Find this on Children of Nuggets, a compilation of the next wave of bands influenced by the garage treasures on Lenny Kaye’s legendary Nuggets. Every home should have one of them… and Children of Nuggests is a pretty great follow-up. One of our previous podcasts features the unbelievable “Trains” by The Nashville Ramblers – one of the most exhilarating tunes you will ever hear by a band who probably haven’t even heard of themselves anymore.
This is from a Joe Meek compilation. Mad, brilliant and a bit frightening. We need a British David Lynch to use this kind of stuff in spooky British films (if British films weren’t so relentlessly shit these days… I have just watched that toss How to Lose Friends and Alienate People.. awful, awful, awful).
Fellow Australians The Go-Betweens are a huge influence on me (Cam) but I have to admit that The Triffids’ most beautiful, sun-bleached melancholia is up right there with Forster and McLennan. Beautiful Waste is one of at least 20 tunes I could have put here
Sometimes it takes a while for new brilliance to register with me (Cam) but this lot are starting to burn through the calcified layers of cynicism and laziness
Tune of the Year. I love Jay-Z when he’s in this kind of mood, there’s no-one to touch him.
What to say about this? It features three of my (Cam’s) absolute heroes. Levon Helm (natch), Larry Campbell (used to tour with Dylan, great player, now producing and arranging for Levon) and the songwriting of Randy Newman (double natch). Love this song so much, distils everything I love about a whole bunch of American musical styles, I love Levon Helm so much… man, this is just LOVELY!
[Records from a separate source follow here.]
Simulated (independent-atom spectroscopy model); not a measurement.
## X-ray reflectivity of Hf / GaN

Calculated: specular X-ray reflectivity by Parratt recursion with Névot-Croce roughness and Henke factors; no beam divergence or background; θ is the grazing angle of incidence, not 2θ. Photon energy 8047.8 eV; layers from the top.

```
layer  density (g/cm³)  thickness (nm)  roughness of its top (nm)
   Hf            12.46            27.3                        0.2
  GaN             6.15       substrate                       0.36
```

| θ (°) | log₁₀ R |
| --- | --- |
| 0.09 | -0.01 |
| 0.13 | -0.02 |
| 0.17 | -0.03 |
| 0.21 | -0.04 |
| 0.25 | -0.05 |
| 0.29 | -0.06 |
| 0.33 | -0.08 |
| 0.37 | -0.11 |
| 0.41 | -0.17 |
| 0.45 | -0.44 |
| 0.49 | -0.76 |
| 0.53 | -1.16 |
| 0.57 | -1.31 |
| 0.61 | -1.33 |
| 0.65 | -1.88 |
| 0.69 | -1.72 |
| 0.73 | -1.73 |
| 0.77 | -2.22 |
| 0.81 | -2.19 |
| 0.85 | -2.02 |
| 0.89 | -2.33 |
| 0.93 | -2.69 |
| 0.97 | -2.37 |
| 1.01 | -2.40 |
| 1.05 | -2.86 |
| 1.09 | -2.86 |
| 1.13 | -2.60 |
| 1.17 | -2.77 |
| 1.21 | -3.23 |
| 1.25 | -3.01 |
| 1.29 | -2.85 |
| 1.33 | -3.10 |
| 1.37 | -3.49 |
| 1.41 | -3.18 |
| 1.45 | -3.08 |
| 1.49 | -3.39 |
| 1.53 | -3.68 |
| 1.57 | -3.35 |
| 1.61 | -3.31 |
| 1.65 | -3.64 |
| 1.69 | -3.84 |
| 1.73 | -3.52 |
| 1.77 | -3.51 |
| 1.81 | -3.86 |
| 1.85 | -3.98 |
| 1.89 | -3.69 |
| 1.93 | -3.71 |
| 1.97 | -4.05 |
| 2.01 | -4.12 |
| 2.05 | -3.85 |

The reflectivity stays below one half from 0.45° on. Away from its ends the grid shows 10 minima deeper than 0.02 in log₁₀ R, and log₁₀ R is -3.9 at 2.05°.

They say Levon and Robbie Robertson have made their peace too so we may yet hear those two play together before the bar closes.
From the brilliant Look Around You 2 TV series from 2006 – this is Robert Popper as Jack Morgan (although he really sounds like Robin Cooper, my other new hero).
One of Bob’s surprisingly numerous filthy songs – it’s on Nashville Skyline too which most of the waistcoat wearing Bobcats (the guys you see sitting behind trestle tables full of C90 cassette-bootlegs in market town town halls on Bank Holiday Monday record fairs ) dont like it.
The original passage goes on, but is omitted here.